I mean, I like inhabiting my body, and I enjoy finding out new things about it (I recall being very excited the first time I realised that I could feel my hip-bone, and spending some time investigating it). And I do like the way it allows me to relate to the outside world through the senses, though I probably don't make as much use of this as I could or should. I like all sorts of sensual things like eating and drinking and feeling interesting fabrics and cool breezes.

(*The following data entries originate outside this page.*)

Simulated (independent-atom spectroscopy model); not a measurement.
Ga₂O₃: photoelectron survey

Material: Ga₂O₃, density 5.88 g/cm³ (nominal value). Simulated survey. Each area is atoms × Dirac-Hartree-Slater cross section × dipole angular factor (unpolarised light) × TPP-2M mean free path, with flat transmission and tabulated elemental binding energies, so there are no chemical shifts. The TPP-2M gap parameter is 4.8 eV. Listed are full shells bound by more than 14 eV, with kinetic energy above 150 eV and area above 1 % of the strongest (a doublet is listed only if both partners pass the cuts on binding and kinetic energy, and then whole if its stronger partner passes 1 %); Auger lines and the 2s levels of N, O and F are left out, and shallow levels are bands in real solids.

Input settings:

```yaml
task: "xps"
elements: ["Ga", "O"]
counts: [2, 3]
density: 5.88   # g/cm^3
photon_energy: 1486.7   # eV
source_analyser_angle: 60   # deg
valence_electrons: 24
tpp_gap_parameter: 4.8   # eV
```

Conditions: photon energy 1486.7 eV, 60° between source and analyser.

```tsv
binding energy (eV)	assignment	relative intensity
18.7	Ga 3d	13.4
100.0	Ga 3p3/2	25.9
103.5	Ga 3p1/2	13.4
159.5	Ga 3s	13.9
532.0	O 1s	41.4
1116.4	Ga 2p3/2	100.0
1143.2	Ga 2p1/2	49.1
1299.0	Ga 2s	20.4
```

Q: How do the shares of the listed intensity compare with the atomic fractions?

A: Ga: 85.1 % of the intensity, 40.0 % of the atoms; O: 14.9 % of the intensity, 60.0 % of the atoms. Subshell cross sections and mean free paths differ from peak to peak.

However, I am yet another person who has been chubbier than I thought I should be at some times, and though I'm all right now ('overweight' according to my doctor, but I really don't think it's too bad!) I still feel lumpy and pink and shiny and cumbersome on many more occasions than I would like. I am pretty much constantly looking at other people around me and wondering what they see when they look at me and I don't like this feeling at all. (I too find other real people in front of me much more anxiety-inducing than media stuff.) I wish I didn't care! But I also wish I had been born with natural grace and elegance.
 
 
Quantum
16:49 / 15.08.05
I like Illmatic's body.

Weirdly, I have no body image problem particularly but I was afflicted with a sort of enforced bulimia at about 18 (Achalasia). This left me with very little desire to eat, so I am skinny but relatively fit, and not very body-conscious at all, which appears to be quite unusual. Most people I know (especially women, especially teens) feel fattish and unhappy with their body, because they have normal bodies. Ironically, the waif-like and elven tall/tiny skinny beautiful girls I know (who receive glares from many women who are jealous of their figures) are no happier with their bodies than normal girls. The grass is always greener I suppose.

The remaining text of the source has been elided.